Now in its fourth iteration, we have collectively developed a learning outcome assignment that asks students to curate in a single semester a multi-paneled exhibition based on research they have done using archival materials. These exhibits are no small feat. They do not consist of one or two glass display cases or lobby units featuring a few key documents and books propped open to illuminate a single page. Rather, they feature a minimum of eighteen highly designed and curated individual panels that cover a range of topics relevant to the subject, hanging banners, video display monitors, as well as original archival materials. Our ambitions were high from the beginning and the students have delivered. During the four-month course, the students are introduced to the director through readings and discussion, the director’s work through screenings, what archives are and how they function and differ from libraries, and what an exhibition is and its purpose. Additionally, with the assistance of myself and a designer, they select a variety of objects that are then digitized and work in teams to write the panel text and labels for the final display in lieu of a traditional end-of-semester research paper. They are driving in fourth gear beginning on day one!

Bursting with pride at the opening of the exhibit generally held on the last day of class, what has become obvious through trial and error is that students simultaneously have an individual and collective learning experience. They, not you, are in control. The collaborative learning and outcome approach used during their media production courses is in full effect for our film production students, which gives them confidence that they can be both researchers and creators. The curation process forces them to synthesize their newfound knowledge and present it jargon-free to an audience unfamiliar with the material. When students discover a unique artifact within the holdings, the discovery empowers them. They claim it as theirs. We have observed that this approach allows them to gain mastery of the subject quickly and expedites their empathy with the artist. Quickly, the romantic notion of the film director as a mythological figure or abstraction dissolves. Unlike using a database or secondary source for gaining information in the research process, they grasp how an individual letter, for example, fits within the context to the collection as a whole. They make big-picture connections and see the beginning, middle, and end of the artist’s career.

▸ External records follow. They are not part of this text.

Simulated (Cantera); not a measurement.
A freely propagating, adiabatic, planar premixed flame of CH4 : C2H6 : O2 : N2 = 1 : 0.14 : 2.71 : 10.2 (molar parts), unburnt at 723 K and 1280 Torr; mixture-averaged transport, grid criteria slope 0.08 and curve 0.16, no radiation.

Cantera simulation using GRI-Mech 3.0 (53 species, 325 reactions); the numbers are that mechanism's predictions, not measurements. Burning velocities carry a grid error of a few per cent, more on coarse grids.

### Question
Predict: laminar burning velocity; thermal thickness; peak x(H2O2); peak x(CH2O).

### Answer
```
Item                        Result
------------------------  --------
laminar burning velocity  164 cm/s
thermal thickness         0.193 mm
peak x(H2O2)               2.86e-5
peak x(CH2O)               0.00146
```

For those who might see opportunities on their campus for trying something similar, here is a sample of mantras we chant under our breath:

Let go of the lecture-driven approach typically associated with humanities classes and allow the students the opportunity to put their production-student hat on while taking a film history class.

Stay open, positive, and aware of bumps in the road. They will occur. Expect initial confusion on the part of the students. They are being asked to do something they have never done before.

Limitations are good. Suggest they only work with a portion of the entire archive. No one is expecting this to be the definitive exhibition of the artist’s career.

Intangibles and the unknown should be embraced, not rejected.

Be very clear about deadlines.

Expect the writing portion to be weaker. Writing the text for the exhibit panels has continually proven the most challenging part. Decide if you are comfortable with writing that is problematic or if you will insist on re-writes. Will you yourself ultimately rewrite work if it still doesn’t rise to the expected level? Remember, students have had it drilled into them for years to prove a thesis. Exhibit writing is more descriptive and does not aim to prove a point. Suggest that students look at other exhibits on campus or elsewhere in order to understand how exhibits are constructed. Allow them time if possible to turn in early drafts of text.